A former JPMorgan Chase & Co. gold trader was ordered to serve six months behind bars for a fraud conviction tied to deceptive orders, the last criminal penalty imposed in a years-long spoofing saga at the bank.
(Bloomberg) — A former JPMorgan Chase & Co. gold trader was ordered to serve six months behind bars for a fraud conviction tied to deceptive orders, the last criminal penalty imposed in a years-long spoofing saga at the bank.
Christopher Jordan was sentenced Friday in Chicago by US District Judge Edmond Chang. Jordan was convicted in December for placing deceptive spoofing orders from 2008 to 2010 that witnesses testified were rampant among traders on JPMorgan’s precious-metals desk.

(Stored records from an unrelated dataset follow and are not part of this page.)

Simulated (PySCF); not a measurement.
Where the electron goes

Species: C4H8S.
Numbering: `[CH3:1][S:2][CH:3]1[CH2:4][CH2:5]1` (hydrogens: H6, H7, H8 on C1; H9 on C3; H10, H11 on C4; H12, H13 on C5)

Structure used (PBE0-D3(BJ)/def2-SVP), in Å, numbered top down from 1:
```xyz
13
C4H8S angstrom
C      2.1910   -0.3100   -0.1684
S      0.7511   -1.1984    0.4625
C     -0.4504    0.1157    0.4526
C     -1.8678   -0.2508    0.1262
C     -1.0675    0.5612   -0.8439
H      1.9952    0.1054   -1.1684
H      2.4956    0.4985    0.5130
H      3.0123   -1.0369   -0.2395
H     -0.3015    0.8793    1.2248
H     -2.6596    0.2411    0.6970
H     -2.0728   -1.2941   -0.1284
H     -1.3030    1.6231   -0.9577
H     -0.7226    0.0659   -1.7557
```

The sentence comes weeks after JPMorgan’s former top gold trader, Gregg Smith, was given a two-year prison term — the stiffest sentence in the US government’s crackdown on questionable trading practices. The desk’s former “boss,” Michael Nowak, got a year behind bars, while two others who pleaded guilty in the case and cooperated with authorities avoided prison.
The JPMorgan cases were the crown jewels of the federal spoofing crackdowns on some major Wall Street banks, including Bank of America Corp., Deutsche Bank AG and Morgan Stanley. JPMorgan agreed in 2020 to pay $920 million to settle allegations brought by the Justice Department. It was the biggest fine by any financial institution accused of market manipulation since the Global Financial Crisis.
Read More: Spoofing Is a Silly Name for Serious Market Rigging: QuickTake
Spoofing has long been known throughout in commodity trading, but it became illegal after the Dodd Frank Act was adopted in 2010. The practice involves placing large buy or sell orders that a trader has no intention of executing that are quickly canceled, but not before they create the false impression of market demand that can move prices.
‘Price Manipulation’
The defense, as part of their case against prison time, argued that Jordan’s actions took place prior to the Dodd-Frank financial law that defined spoofing and made it illegal. The judge rejected this argument.
“There was no need to spell out exactly what spoofing was because price manipulation was barred, and that’s what this is,” the judge said. “This was a very serious offense. You did put out lies into the market in the form of those spoof orders, and the government is correct that market integrity is a paramount value to our economy.”
Jordan worked on the JPMorgan precious-metals desk for about three years and then spent a few months in 2010 working for Credit Suisse AG. It was during 2008, 2009 and 2010 that prosecutors alleged Jordan was placing orders to buy and sell precious metals without the intent to execute the trades.
At the center of the case was a meeting between Jordan and an FBI agent in 2018, during which prosecutors argued that Jordan admitted to fraudulent trading. Defense attorneys for Jordan said their client never admitted specifically to spoofing or fraud or any other kind of illegal activity — claims that the FBI agent, Jonathan Luca, confirmed during his testimony on the witness stand.
The government said Smith was the most prolific spoofer on JPMorgan’s powerful global trading desk, which bought and sold gold and silver. Smith clicked his computer mouse so fast to place and cancel orders that colleagues joked he needed to ice his fingers to cool them down, according to testimony at his trial.
Federal jurors in Chicago convicted Smith and Nowak last year after concluding the two had used deceptive trade orders to move precious-metals prices up and down for profit from 2008 to 2016. In earlier trials, two former precious-metals traders at Deutsche Bank and two from Bank of America also were convicted of spoofing. All four got one-year sentences.
During Jordan’s trial in December, his lawyers argued he’d traded “according to the rules as he understood them,” telling jurors to be careful not to apply current standards to his trading from 2008 to 2010.
The case is US v. Smith et al, 19-cr-00669, US District Court, Northern District of Illinois (Chicago).